On A Naked Fakir in the Parliament Square

The unveiling of the statue of Mahatma Gandhi in the Parliament Square in London is a moment of triumph for the British Asian community. The statue of the man, who, like no other, represented an unique resistance to British commercial imperialism, being put at the very heart of such institution indicates the prominence and influence of the British Asians in the public life of the UK. The representatives of the community turned up in large numbers, along with a number of students from Hindu faith schools in London. It was a great moment of asserting a community identity and of celebrating integration in the life of their adopted country.
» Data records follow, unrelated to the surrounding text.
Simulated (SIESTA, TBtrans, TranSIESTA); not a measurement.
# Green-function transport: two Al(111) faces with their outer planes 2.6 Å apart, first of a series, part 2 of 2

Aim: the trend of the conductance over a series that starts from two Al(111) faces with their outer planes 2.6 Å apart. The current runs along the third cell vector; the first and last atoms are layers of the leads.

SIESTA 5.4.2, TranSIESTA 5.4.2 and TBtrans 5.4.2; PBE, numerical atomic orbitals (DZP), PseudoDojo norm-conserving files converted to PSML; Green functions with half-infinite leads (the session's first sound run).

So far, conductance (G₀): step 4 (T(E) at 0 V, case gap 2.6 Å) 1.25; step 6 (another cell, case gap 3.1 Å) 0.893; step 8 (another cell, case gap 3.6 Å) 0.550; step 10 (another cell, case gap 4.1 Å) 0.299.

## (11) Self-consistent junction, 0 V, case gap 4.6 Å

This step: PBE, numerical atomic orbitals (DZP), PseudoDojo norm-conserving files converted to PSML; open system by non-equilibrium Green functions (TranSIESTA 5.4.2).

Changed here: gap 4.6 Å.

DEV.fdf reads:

This is a triumph without a corresponding defeat though, fittingly for the man being celebrated. This is not one identity getting better of another - which is the usual zero-sum meaning we associate with the word 'triumph' - but the realisation of a much subtler message Gandhi embodied in his work. Vijay Merchant, the ex-Indian Cricketer who dropped out of the Indian Test Cricket Team in 1932 in protest against the treatment of Indian Nationalist leaders including Gandhi, told a story about Gandhi, which might be appropriate for the occasion. Mr Merchant described the moment when he had the opportunity to meet Gandhi in person first time and presented him with an autograph book, belonging to his sister. Gandhi took the autograph book and chose to sign on the page containing the autographs of all the members of the 1933 MCC Cricket Team (captained by Douglas Jardine) - and he appended his name at the bottom of the list, signing as "17. M K Gandhi". [A slightly different version of this story appears in Judson K Cornelius' Political Humour, which put Laxmi Merchant, Vijays sister, as the main protagonist] The message was indeed unequivocal - Gandhi saw no quarrels with the English Cricket Team, and by extension, the common people of England! Indeed, for a long period of time, he also served as a loyal member of the empire, serving as a Nurse in the Boer War and recruiting Indian servicemen for the Allies in the First World War. He, as a man who believed in the goodness of English people and the British sense of fairness and justice (not unlike many of the Founders of America, including Benjamin Franklin), does indeed have a rightful place in the Parliament Square in London.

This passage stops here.